The three main party leaders have all recently made speeches on capitalism. All three - though Clegg to a lesser extent - seem to be stuck in an out-dated mindset.
What I mean is that for years, politicians from the centre-right leftwards agreed that capitalism was unfair but at least delivered the goods. However, it is now questionable that it can even do the latter. The problem is not, then, simply that capitalism is predatory, irresponsible, unfair or immoral. It's that it is inefficient too. As Faisal Islam rightly says, the party leaders just don't see this.
Now, before the closed-mind libertarians whine, I'll agree that capitalism has been a massive force for global prosperity. But on this, everyone agrees. It was Marx, not Hayek, who wrote that capitalism 'during its rule of scarce 100 years, has created more massive and more colossal productive forces than have all preceding generations together.' However, to presume that this must continue is to mere inductive reasoning, of the sort the chicken commits when he expects to be fed by the farmer, only to have her neck wrung.
I'll also agree that capitalist economies are superior to centrally planned ones. This is as true as the fact that I'm a better fiddle player than Abu Hamza - and as relevant.
Instead, what I mean is that there are (at least) four problems with capitalism, which the current crisis has revealed rather than caused:
1. The rise of low-wage competition from Asia, the slowdown in the rate of innovation, and the difficulty of monetizing some innovations has lead to a long-standing dearth of profitable investment opportunities and thus to slow real growth. One effect of this has been that money has flowed into malinvestments instead, creating a tendency towards speculative bubbles and slumps.
2. Top-down control of companies is inefficient, both for Hayekian reasons (bosses haven't the knowledge or rationality to control big organizations) and because of perverse incentives and selection effects.

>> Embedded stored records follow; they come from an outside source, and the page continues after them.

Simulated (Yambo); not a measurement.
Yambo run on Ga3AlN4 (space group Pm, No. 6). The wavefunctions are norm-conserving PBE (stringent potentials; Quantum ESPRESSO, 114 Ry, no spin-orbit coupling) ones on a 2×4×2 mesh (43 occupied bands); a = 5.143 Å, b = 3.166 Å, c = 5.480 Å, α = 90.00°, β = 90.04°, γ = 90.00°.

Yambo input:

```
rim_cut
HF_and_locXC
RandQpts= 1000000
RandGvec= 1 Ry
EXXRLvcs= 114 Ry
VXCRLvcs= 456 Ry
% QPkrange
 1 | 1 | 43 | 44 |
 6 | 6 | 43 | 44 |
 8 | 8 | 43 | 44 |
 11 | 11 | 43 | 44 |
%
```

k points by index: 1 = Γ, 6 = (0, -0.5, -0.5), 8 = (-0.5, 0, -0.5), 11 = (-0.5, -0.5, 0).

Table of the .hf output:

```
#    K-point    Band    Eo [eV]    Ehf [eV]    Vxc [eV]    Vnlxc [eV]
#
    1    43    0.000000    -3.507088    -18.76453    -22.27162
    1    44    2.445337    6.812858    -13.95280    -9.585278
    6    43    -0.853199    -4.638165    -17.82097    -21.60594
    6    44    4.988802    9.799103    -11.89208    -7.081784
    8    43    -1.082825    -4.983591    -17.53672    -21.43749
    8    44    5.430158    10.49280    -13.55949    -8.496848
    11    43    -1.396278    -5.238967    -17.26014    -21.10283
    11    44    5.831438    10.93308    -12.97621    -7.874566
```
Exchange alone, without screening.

3. Capitalism concentrates ownership of (some) risky assets into a few hands, and thus creates greater fragility and vulnerability to crises than is technically necessary.
4. There's a division between ownership and control. The problem of collective action, allied to the fact that the key asset in many firms is human rather than physical capital, means that shareholders are unwilling and unable to control firms. The result is that they become mechanisms whereby bosses and key workers can tunnel assets away from formal owners to those with real power.
One can, of course, question how severe these problems are. We shouldn't expect an economic system to be perfect; as Adam Smith said, there is a lot of ruin in a nation.
And one could argue that these problems can be mitigated or glossed over by better macroeconomic policy - though I'd be sceptical of this; in an economy lacking investment and capacity, increased aggregate demand would lead to inflation before full employment.
My point, though, is simple. The flaws with capitalism are, increasingly, not merely those of fairness but of efficiency too. And the political parties don't seen sufficiently aware of this.